OLYMPICS / Your Story

'Bangbang' carry mountainous city on their shoulders
By Lin Shujuan
China Daily Staff Writer
Updated: 2008-06-17 11:23

 

The four flights of stairs the national weightlifting champion Li Bin climbed before he reached the final stage to light the cauldron to end the torch relay reminded me of a faded photo about the city taken in the 1960s.

It is a photo featuring a long flight of stone stairs in front of the Chaotianmen Port, known as the starting point for the centuries-old city set in the middle reaches of the Yangtze River, which has long been an economic hub of western China.

Such a terrain explains why Chongqing, the most populous municipality in the world as home to 32 million people, has the least ownership of bicycles, yet the most number of porters who bear the city's weights on their shoulders.

Better known as the bangbang army, they are about Chongqing's most distinctive and traditional population. Arriving from the countryside with no skills and minimal education, they pick up the cheapest of tools - a bamboo pole (or bangbang) and some rope - and hang around the docks, the markets and the bus stations waiting for goods to carry up the steep slopes of this mountain port.

It is surprising to find that such realization can have revealed such a lively aspect about the city, which is most of the time associated with hotpot, beauties and more recently, a night view comparable to that of Hong Kong.

As I was on the way to the Chaotianmen Port, the sight of the bangbang army was almost ubiquitous.

The stone stairs have long gone and are now replaced with a modern plaza complete with an as impressive fleet of concrete stairs.

But the bangbang army is still there. Bare armed and almost in their middle age, they were carrying newly arrived cases of TV sets upon their tanned shoulders and strong muscles.

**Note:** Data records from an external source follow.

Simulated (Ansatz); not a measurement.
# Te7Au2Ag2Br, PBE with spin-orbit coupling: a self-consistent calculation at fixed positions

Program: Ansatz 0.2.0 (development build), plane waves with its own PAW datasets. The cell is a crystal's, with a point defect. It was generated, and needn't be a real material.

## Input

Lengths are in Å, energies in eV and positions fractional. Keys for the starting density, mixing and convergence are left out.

"People in such a city can't do without bangbang like us," said one of them surnamed Xu from Dianjiang, Sichuan.

"Bangbang is in fact an easy profession to handle as long as you have enough strength," said He, a 50-year-old from Guang'an, Sichuan province.

Since the torch was having its relay in the city, he and some fellow porters took the morning off to watch it live on TV.

"But it doesn't really matter, as long as I saw it and knew that it was in the city," he said.